Last updated on June 17, 2014
Symmetry and Asymmetry (Part 1)
Is Moderation Good or Bad? (Part 3)
Nerfs, Buffs, Additions, and Subtractions
The previous statements assume that the developers know what to fix, and how to fix it. That’s where things turn dicey quite quickly. What steps do you take to make things right? Will changing this aspect make something far more powerful in the process? What steps will turn the game into something more fun and more competitive for all options at the same time? As an ideal, you’d hope the whole game would fix, but it often appears like the shuffling of the card deck in poker: it’s the same cards, but you get a different hand, and sometimes that hand wins and sometimes it loses. You never know what’s going to happen!
In the video game community, we call these two styles of balancing “buffs” and “nerfs”. The former refers to passive effects granted via “buffing” spelling, and this means to make something better. “Nerfs” means to reduce the power of something substantially – meaning to turn it into something very much like a NERF product. Either approach seems to be used in exclusion to the other (at least in the grand scale), but both present new issues when enacted.
I mention this specifically due to Blizzard Entertainment. As an avid player of World of WarCraft (currently unsubscribed, but certainly willing for a new expansion to come out soon), I see the nerf bat swung early and often when it comes to my class in particular. For whatever reason, they can never balance Warrior damage for player vs. player combat, and the initial expansion patch turns them into incredible burst damage powerhouses. Want to charge a Mage and instantly kill them? It’ll work in those few, precious days before they hotfix them, that’s for sure. Inevitably, they take that power away from me.
I remember long ago when I played a Druid: Feral suddenly became viable with the release of The Burning Crusade, and I took the opportunity to play a master of shapeshifting. Bear form, supposedly a tank, could really out-DPS every other class, and even present a formidable challenge in PvP. More than once, I came out the victor due to the new Ravage ability, and enjoyed my glorious month of total dominance. Then came the nerf bat, and all was lost.
But Blizzard does not seem to realize what nerfing does: it makes other deficient strategies more powerful. Nerfs become indirect buffs to other classes just by virtue of the precarious scales; to weigh one thing down means the other will tilt upward. So do caster classes suddenly turn into powerhouses again, and…they don’t get nerfed, for whatever reason. Warrior and Druid became rather gimped and worthless for PvP, relegated to PvE roles once again, and that cycle continues again and again. Of course, they keep stating they want to fix the class imbalance, but they often create new problems in its stead.

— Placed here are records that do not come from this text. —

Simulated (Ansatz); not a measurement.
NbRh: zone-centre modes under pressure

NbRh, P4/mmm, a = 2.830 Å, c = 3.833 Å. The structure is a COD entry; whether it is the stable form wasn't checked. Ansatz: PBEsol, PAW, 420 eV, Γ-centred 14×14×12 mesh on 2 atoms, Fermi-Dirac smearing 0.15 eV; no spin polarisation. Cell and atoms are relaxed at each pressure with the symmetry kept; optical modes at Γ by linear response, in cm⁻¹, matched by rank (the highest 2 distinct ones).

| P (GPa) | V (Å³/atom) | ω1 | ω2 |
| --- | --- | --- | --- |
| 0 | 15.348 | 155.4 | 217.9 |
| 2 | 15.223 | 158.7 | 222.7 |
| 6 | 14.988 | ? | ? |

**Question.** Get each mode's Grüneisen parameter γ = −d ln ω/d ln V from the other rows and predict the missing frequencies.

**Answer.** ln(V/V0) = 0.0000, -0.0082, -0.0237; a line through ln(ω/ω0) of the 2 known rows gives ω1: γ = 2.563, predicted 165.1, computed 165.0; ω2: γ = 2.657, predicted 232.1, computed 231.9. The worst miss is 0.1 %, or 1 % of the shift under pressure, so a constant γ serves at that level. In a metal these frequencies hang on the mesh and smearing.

Same thing goes for Hearthstone: they nerf some cards, and that deck build collapses while other ones turn dominant. You really can’t control the meta-game of any competitive environment just by weaknening cards because the relative strength of slightly weaker cards turns them into a dominant threat without the counters they once had. Just play upper level Hearthstone and see if you don’t encounter a billion Warlocks playing the exact same Zoolock deck over, and over, and over again. It turns into a game of efficiency where, really, the strategy just turns to playing whatever is in your hand. It turned this way due to nerfing Priest control decks and Hunter Mid-range, and now no one can control the ZOO. And it takes them months to fix this!
Nerfs look good in theory, but often fail in practice due to a lack of focus on the real problem. Buffs, on the other hand, seem rarely tried in most balancing games, and that’s strange to me. Why not escalate the power of every strategy to make the dominant optimal plays a little less frightening? Isn’t this the suggestion you see in most forums around the Internet? That line of thought probably arise from personal devotion to whatever got nerfed in the first place. Why not just make my character more powerful while keeping the more powerful characters the same?
Honestly, I move into conjecture here, but I theorize it’s because they don’t want to make anything too powerful actively for fear of breaking the game. If it arises naturally as players document all the variations and optimal efficiencies they can muster, that’s part of the experience. However, for a developer to take too much of an active part in determing what’s powerful might just spoil it for everyone. I can only think of one instance where this happened off the top of my head: Yun and Yang in Street Fighter IV: Arcade Edition. Yoshinori Ono literally declared that he would create a top tier that everyone would want to beat, just like the old days! True to his word, they dominated the early stages of the game to the point where most players didn’t see a need to pick anyone else. You can imagine the whining and the boredom that arose!
People complained, and the nerfs came, and the vortex began to dominate. So, while vortex play obviously wasn’t intended, at least it was far more interesting than watching two guys playing Yang, Yun, or some combination thereof over and over again. In a cast of fourty or so characters, that’s probably a good thing.
You’ll notice that my examples come primarily from asymmetric games, and mostly they’re more prone to these issues than most. A nerf or a buff in an FPS merely means decreasing the power of whatever weapon across the board for everyone. That move instantly negates the problem in most cases, and fact that every player holds the same tools means that it can never truly unbalance the game. Asymmetric games, on the other hand, could cause a massive rift that might make the game completely horrible to play at upper levels. That’s what makes them so precarious to balance. I’m hard pressed to say any developer mastered how to nerf or buff at the right time, if it is possible at all!